Did Ford get it wrong?

Philip Hunter.

Student ID Number 800624597

The Long Awaited Ford Mustang

Ford Australia announced to the public in August 2013 that it would be releasing a right hand drive version of the legendary Ford Mustang to the Australian and New Zealand Marketplace.

In 2015, Ford worldwide had produced 76,124 Mustangs in the first half of the year, securing their pole position as the most successful selling sports car world wide.  Allocations for right hand drive models were initially split across the UK, Australia and New Zealand.  Orders had topped over 3000 by sept 2015 in Australia, sending delivery dates out into 2017.  The UK market had committed to 2000 vehicles.

Ford’s marketing strategy appears to have worked well, targeting potential customers to commit to a purchase by taking orders for the vehicles prior to them being released, even prior to the pricing being confirmed.  Indications in 2015 were that “The Ford Mustang is priced from $44,990 to $63,990 plus on-road costs in Australia.”

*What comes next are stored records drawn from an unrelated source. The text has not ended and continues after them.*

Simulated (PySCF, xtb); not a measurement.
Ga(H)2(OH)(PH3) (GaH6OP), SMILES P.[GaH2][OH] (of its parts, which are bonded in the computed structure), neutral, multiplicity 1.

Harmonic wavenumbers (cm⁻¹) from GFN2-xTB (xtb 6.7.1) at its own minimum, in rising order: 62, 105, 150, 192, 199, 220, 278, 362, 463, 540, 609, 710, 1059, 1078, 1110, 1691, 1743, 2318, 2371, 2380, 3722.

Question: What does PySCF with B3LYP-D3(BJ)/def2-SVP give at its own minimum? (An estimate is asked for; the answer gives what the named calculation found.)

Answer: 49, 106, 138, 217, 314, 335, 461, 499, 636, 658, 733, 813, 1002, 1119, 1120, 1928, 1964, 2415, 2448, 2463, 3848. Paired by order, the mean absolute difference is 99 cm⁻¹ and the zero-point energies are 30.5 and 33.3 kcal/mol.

With orders for right hand vehicles in excess of 5,500 vehicles, Ford underestimated how long these vehicles would take to produce, yet kept taking orders?

Marketing success or failure?

The outcomes of such a successful pre-purchase campaign, that included taking orders and deposits from customers, then failing to deliver, has surely disappointed many of its customers?


For the customers that had been lured into being part of the brand’s new product, the wait was an exciting time.  Those first on the wait list started to receive their vehicles, and due to the failure of Ford to correctly anticipate the demand became the proud owners of a vehicle that was worth much more than they purchased it for.

Ford have succeeded in covering their bases for segmentation during their marketing campaign of the Mustang.  If we look at the Vals approach to lifestyle values segments, it appears that the product appeals to all three of the motivations.  Ideals people with their appetite for new technology, the achievement consumers, who buy products demonstrating their success and the self expressionists who are driven by risk taking. Ford have successfully appealed to both those thrill seeking Aussies of all ages with disposable income, who don’t mind a thumping V8 regardless of the fuel consumption, and the fuel conscious individuals who prefer the 4 cylinder turbo charged version, the car delivers.


Other customers not so connected to the vehicle after deliver took advantage of their new appreciating asset and on-sold the vehicles to other more loyal buyers, who were willing to pay more than Ford were selling them for.  Surely lost revenues from Ford’s intention to ‘keep the pricing competitive’ have backfired, losing millions in revenue?  Whilst this isn’t a failure in segmentation, targeting or positioning, it is a serious flaw in the 4 p’s when we consider vehicles being sold for up to 50% profit.  Their (Ford) promotional approach to pricing appears to have made the vehicle too affordable, losing some of the magic.  It appears mistakes were made during the competitive analysis when comparing other manufacturers placement of price versus value.

There is little comparative competition due to Holden not committing to selling the Camaro in Australia due as Holden and Chevrolet “does not forecast enough volume potential from markets including Australia, the UK and South Africa to support the investment in factory RHD Camaro production”.  Nevertheless Ford have priced too low, not kept up with supply leaving many customers disappointed post commitment and pre-delivery, and lost revenue.

Too little to late?

To keep up with the ongoing orders of the Mustang, Ford have diverted more vehicles to the Australian market for 2017, but will it be enough?  Will the fans keep coming, or will customer interest waiver once Holden return serve with their rumoured response, offering a wildly improved version of the Commodore SS for those who don’t want to wait any longer?  Time will tell…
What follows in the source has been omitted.